MLP FU
Scikit-learn/Data Preprocessing

Dimensionality Reduction

What is Dimensionality Reduction?

Dimensionality reduction means making your dataset smaller by reducing the number of features (columns), while keeping as much useful information as possible. This helps with visualization, speeds up training, and can improve model performance.

Why Use Dimensionality Reduction?

  • Datasets with many features can be hard to work with
  • Reduces noise and redundancy
  • Makes data easier to visualize and understand

Example: Principal Component Analysis (PCA)

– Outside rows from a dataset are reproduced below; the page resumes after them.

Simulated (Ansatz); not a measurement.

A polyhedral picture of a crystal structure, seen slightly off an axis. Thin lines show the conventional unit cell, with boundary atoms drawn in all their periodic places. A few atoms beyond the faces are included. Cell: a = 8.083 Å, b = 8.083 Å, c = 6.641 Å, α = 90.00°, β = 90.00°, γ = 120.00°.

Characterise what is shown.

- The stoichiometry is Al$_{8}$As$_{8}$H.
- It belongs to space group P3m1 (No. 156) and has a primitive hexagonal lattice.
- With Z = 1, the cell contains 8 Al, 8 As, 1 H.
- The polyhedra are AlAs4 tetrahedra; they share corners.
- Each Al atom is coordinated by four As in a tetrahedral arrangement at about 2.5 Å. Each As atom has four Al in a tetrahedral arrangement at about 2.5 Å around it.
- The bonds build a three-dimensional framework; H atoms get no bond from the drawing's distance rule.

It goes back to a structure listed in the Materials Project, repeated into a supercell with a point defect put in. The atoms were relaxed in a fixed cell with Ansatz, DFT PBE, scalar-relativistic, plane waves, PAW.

PCA is a popular method for dimensionality reduction. It finds new features (called principal components) that capture the most variance (information) in your data.

import pandas as pd
from sklearn.decomposition import PCA
import numpy as np

# Sample data with 3 features
X = np.array([
  [2.5, 2.4, 1.2],
  [0.5, 0.7, 0.3],
  [2.2, 2.9, 1.7],
  [1.9, 2.2, 1.1],
  [3.1, 3.0, 2.0],
  [2.3, 2.7, 1.6],
  [2, 1.6, 0.9],
  [1, 1.1, 0.2],
  [1.5, 1.6, 0.7],
  [1.1, 0.9, 0.1]
])

# Reduce to 2 principal components
pca = PCA(n_components=2)
X_reduced = pca.fit_transform(X)

print("Reduced data:", X_reduced)
print("Explained variance ratio:", pca.explained_variance_ratio_)

# Inverse transform: project back to original space
X_original_space = pca.inverse_transform(X_reduced)
print("Back in original space:", X_original_space)
  • import pandas as pd: Loads pandas (not used in this example, but often helpful for real data).
  • from sklearn.decomposition import PCA: Imports PCA for dimensionality reduction.
  • X = np.array([...]): Example dataset with 3 features.
  • pca = PCA(n_components=2): Set up PCA to keep 2 components.
  • pca.fit_transform(X): Reduces the data to 2 dimensions.
  • pca.explained_variance_ratio_: Shows how much information each component keeps.
  • pca.inverse_transform(X_reduced): Projects reduced data back to the original feature space.

Visual: Dimensionality Reduction Process

When to Use

  • Your dataset has many features
  • You want to visualize high-dimensional data
  • You want to remove noise or redundancy

Summary Table

StepWhat it Does
Fit PCAFinds principal components
TransformReduces data to fewer dimensions
Explained VarianceShows info kept by each component
Inverse TransformProjects reduced data back to original space

Dimensionality reduction helps you simplify your data while keeping the most important information.